Chaon Cross is coming to the role of Lady Macbeth 20 years after playing it the first time at what is now the American Shakespeare Center in Staunton, Virginia. The most significant change for her since that time, she says, is becoming a mother. In a talk-back program with high school students after a matinee, Cross says she instigated the discussion with Posner that led to the new opening scene, pointing out that Shakespeare’s text often references that the Macbeths were onetime parents. Furthermore, children—the Macbeths lacking them while his key enemies have progeny—is a major theme of the play. In that tacked-on beginning, we can see the evolution in Lady Macbeth’s temperament, but it is in Cross’s burning intensity delivering the “unsex me” speech that she gives up her sense of motherhood in order to pour all her emotional and psychological energy into her husband’s success. Cross and Peakes have great chemistry as the Macbeths, sharing that second-nature sense spouses have of each other’s presence and preferences. The two express through their demeanor toward each other a depth within the text that supplements what they express with the text.

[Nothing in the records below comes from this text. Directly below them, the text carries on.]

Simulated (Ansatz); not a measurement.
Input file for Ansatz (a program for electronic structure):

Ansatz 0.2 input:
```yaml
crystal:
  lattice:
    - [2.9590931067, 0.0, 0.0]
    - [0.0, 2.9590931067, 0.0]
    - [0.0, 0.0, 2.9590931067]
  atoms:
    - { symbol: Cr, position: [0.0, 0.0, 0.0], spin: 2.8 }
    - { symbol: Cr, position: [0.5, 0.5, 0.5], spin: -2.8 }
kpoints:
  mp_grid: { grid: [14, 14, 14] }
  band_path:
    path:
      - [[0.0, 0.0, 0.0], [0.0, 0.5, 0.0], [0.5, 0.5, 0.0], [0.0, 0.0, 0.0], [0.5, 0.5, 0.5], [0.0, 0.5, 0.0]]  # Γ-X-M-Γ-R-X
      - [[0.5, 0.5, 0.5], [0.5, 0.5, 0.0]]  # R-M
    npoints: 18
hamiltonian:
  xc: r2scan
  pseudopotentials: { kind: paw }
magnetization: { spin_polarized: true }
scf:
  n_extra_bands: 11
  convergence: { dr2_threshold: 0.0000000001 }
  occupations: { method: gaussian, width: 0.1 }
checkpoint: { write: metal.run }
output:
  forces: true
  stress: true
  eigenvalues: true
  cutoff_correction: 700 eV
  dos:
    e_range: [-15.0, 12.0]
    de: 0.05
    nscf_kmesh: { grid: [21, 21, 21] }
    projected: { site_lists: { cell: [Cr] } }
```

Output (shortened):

Posner maintains many of the same manipulations of Shakespeare’s text and plot structure he applied in his first outing with this play, such as juxtaposing lines for a more cinematic effect. This time, thank goodness, he doesn’t overlay Macbeth’s aside on how he must “o’erleap” the Prince of Cumberland with Lady Macbeth’s letter reading, as he did in the Folger production. However, he still plays out Banquo’s murder at the back of the stage while the Macbeths talk of rooky woods at the front. For soliloquies, all action stops as the soliloquizing character, in spotlight, speaks. After the Weird Sisters greet the two, Banquo does his "instruments of darkness" passage as a soliloquy (rather than speaking it to Macbeth), then, with a bell and light cue, the focus shifts to Macbeth for his “Cannot be ill, cannot be good” soliloquy. Similarly, Posner has Banquo's "Thou hast it" soliloquy at the beginning of Act III, Scene 1, lead directly into Macbeth's "To be thus is nothing" soliloquy from later in that scene.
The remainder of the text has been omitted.